Food pantry opens in Schenectady's Bellevue neighborhood

'This will help bridge the gap on a day-to-day basis'
Food pantry opens in Schenectady's Bellevue neighborhood
Rich Scheenstra adds goods to the cupboard that have been donated to the new food pantry at Bellevue Reformed Church.
Photographer: MARC SCHULTZ

A few dozen people gathered outside Bellevue Reformed Church in Schenectady on Sunday, and, one by one, each took a can of soup, tuna, diced tomatoes or pasta and placed it in a newly mounted cabinet.

On the side of the wooden cupboard, complete with four levels of shelving, read the words “Take what you need. Give what you can. Everything is a blessing.”

A free little food pantry opened up Sunday outside the church on Broadway. While other city neighborhoods have more centralized resources to feed the hungry, the church’s pantry is aimed at helping Bellevue residents who aren’t sure where their next meal will come from.

“This will help bridge the gap on a day-to-day basis,” said Nicole Gentile, a church member who led the effort to create the food pantry. “You couldn’t live off of it, but it could help if you know you don’t have a meal tonight for your family.”

The idea for the pantry had been in the works for a few months, said Gentile, who worked with four other committee members to make the project a reality. As an AmeriCorps Vista Fellow, she’s spent much of the year mapping out food resources in the county, she said.

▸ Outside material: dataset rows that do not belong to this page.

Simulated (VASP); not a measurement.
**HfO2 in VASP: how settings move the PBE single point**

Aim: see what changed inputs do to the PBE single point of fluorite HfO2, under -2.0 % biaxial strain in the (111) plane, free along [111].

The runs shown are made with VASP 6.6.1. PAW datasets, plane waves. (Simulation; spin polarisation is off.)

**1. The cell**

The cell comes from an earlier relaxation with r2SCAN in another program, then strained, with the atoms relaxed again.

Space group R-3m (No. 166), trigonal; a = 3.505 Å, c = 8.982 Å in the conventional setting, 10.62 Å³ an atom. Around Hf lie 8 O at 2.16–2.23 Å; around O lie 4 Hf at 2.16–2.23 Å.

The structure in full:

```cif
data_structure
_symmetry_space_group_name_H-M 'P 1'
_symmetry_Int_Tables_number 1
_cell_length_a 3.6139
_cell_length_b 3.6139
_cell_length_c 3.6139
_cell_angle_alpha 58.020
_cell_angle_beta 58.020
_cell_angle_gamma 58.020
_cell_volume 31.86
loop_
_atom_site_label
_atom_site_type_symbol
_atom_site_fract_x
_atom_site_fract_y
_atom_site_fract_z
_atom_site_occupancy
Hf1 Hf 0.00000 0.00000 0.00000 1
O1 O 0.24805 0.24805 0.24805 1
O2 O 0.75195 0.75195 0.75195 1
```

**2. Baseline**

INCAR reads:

After breaking down the neighborhoods in Schenectady, she noticed the closest food pantry in Bellevue is on lower Broadway, which is a bit too far away to be useful to most residents, Gentile said.

Though she lives in Rotterdam, she’s been a member of the Bellevue church her whole life, she said.

Taking a page from the Free Little Libraries in Albany, where passersby can take a book from a home with a makeshift bookcase in their yard, Gentile decided to fashion something similar, but for food and hygiene products.

“We don’t have the capacity to operate a whole food pantry, but the idea is you can come any time of day, and you don’t have to have documentation that says you’re a resident of the area, because that’s a barrier for some people,” she said.


The pantry is located just outside the church’s front entrance, and will be open 24 hours a day, seven days a week, Gentile said. The hope is that it will become not just a church project, but a community one, she said, where residents both use the pantry as needed and drop off non-perishable items to keep it stocked.

The rule for food, Gentile added, is “if you wouldn’t eat it, don’t donate it.”

Gentile is hopeful the idea might inspire similar food pantries to pop up elsewhere in the community.

Pastor Rich Scheenstra views the food pantry as a way the church can be more directly involved in the community. He echoed Gentile, saying Bellevue is a neighborhood that lacks resources to fight hunger, even though the problem affects a number of families who live there.

He acknowledged the potential for things to go awry, noting someone could vandalize the pantry or clean it out and sell the items for personal gain, but he said the overall cause matches up with the church’s mission.

“We know the risks involved and the possible problems along the way,” Scheenstra said. “But we’re excited to see what we’ll learn from this.”